Stupid question but what will happen if I switch on a CFL bulb that has a hole in it?


Flashlight Enthusiast
Aug 1, 2007
SW Ohio
The filaments at the tube ends will attempt to light and probably burn out since there is air in the tube and no arc (technically more of a low pressure discharge than an arc) can be struck. The CFL ballast circuit is a simple push-pull oscillator/driver that depends on the electrical load of the arc tube to function. Without that load the circuit is designed to fail due to excessive voltage across the transistor junctions or possibly current shoot through of the two transistors. You'll probably hear a little pop sound as the ballast circuit dies.

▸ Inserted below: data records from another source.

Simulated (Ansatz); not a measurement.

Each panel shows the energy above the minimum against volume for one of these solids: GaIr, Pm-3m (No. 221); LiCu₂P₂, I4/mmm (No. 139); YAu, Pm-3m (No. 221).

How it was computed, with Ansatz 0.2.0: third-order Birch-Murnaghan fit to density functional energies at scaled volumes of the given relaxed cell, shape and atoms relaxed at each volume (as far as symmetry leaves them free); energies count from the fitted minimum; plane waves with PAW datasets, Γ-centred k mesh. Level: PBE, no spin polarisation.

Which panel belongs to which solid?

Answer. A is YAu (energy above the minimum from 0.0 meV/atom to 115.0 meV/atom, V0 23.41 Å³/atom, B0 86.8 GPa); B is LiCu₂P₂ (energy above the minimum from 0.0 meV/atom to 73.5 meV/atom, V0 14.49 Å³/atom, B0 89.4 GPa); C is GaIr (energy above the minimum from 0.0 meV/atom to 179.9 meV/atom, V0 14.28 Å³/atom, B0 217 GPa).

I haven't actually investigated how the driver circuit is designed to quietly kill itself at end of life of the CFL tube. Early CFLs often died with smoke and/or odors because the ballast tried to continue to drive a dead tube and it would melt down capacitors inside the ballast. This obviously would scare consumers away from the product so they designed the circuit to die quietly at EOL. I do notice that before the EOL, some CFLs get very hot near the electrodes as the voltage drop there becomes very high and much power gets dissipated. I've seen the glass crack, even melt and the plastic casing near the electrode burn and emit odors. When the glass cracks or melts, air enters the tube and the arc is lost. The ballast circuit will then quietly kill itself.